Section 402.909 of the Local Government Code is entitled, "Prohibited Employment of or Contracting With Former Trustee or Board Member" and provides:

(a) This section applies to a municipality that creates a board of trustees or other board to manage and control a water, wastewater, storm water, or drainage utility system that the municipality owns.

(b) The municipality or a board of trustees or other board described by Subsection (a) may not employ or contract with an individual who was a member of the board before the second anniversary of the date the individual ceased to be a member of the board.

Tex. Loc. Gov't Code Ann. 402.909 (Vernon Supp. 2002) (emphasis added).

Subsection (a) of section 402.909 specifically declares that it "applies to a municipality that creates a board of trustees." (emphasis added). Section 311.012(a) of the Government Code, which is part of the Code Construction Act, provides that "[w]ords in the present tense include the future tense." This rule of construction does not indicate, however, that the present tense includes the past tense or the perfect tense. Tex. Gov't Code Ann. 311.012(a) (Vernon 1998). Had it intended that meaning, the legislature might easily have used the term "has created or shall create" instead of the single verb "creates." The legislature might also have chosen to use the verb "operates." "Operates" implies an ongoing activity. See X Oxford English Dictionary 847 (2d ed. 1989) ("Operate" means "[t]o be in working, exercise force or influence, produce an effect, act, work."). "Creates," on the other hand, suggests a one-time event. See III Oxford English Dictionary 1134 (2d ed. 1989) ("Creates" means "[t]o bring into being, cause to exist; esp to produce where nothing was before . . . ."). Section 311.011(a) of the Government Code provides that "[w]ords and phrases shall be read in context and construed according to the rules of grammar and common usage." Id. 311.011(a). Consequently, subsection (a) of section 402.909 would seem on its face to apply only to a municipality that creates the relevant board of trustees on or after the effective date of the statute. Section 43 of Senate Bill 1444, which enacted section 402.909 of the Local Government Code, provides:

SECTION 43. This Act takes effect immediately if it receives a vote of two-thirds of all the members elected to each house, as provided by Section 39, Article III, Texas Constitution. If this Act does not receive the vote necessary for immediate effect, this Act takes effect September 1, 2001.

The bill did in fact pass both houses of the legislature with a greater than two-third's majority, and as a result, became effective on June 17, 2001. See Act of May 26, 2001, 77th Leg., R.S., ch. 1423, 38, 43, 2001 Tex. Gen. Laws 5069, 5078, 5080.

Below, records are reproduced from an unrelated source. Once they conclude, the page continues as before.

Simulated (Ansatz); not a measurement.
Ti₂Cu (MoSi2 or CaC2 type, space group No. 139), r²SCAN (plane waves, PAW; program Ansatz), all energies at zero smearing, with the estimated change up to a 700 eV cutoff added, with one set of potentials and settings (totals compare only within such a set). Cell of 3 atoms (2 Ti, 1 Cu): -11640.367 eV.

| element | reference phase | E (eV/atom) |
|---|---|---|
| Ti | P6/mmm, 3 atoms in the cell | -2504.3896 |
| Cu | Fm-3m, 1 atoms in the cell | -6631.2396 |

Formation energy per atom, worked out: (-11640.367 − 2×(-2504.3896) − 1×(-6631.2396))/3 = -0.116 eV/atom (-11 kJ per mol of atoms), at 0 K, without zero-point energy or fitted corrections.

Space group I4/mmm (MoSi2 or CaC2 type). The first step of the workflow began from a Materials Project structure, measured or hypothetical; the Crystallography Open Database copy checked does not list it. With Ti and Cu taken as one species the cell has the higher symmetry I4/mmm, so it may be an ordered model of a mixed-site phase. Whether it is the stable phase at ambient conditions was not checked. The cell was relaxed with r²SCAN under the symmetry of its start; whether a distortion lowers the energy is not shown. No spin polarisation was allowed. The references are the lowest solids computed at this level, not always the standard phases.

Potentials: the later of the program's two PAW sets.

Although retroactive laws are prohibited by article I, section 16 of the Texas Constitution, this provision "operates only to prohibit the application of statutes which disturb vested, substantive rights." Ibarra v. State, 11 S.W.3d 189, 192 (Tex. Crim. App. 1999). See McCain v. Yost, 284 S.W.2d 898 (Tex. 1955); Southwestern Bell Tel. Co. v. Pub. Util. Comm'n, 615 S.W.2d 947, 956 (Tex. Civ. App.-Austin 1981, writ ref'd n.r.e.). In our view, there can be no doubt that the legislature could have made section 402.909(a) applicable to a board created in 1992. Application of the statute to boards created before 2001 would not have impaired vested or substantive rights. But the legislature did not explicitly opt to apply the statute in a retroactive manner.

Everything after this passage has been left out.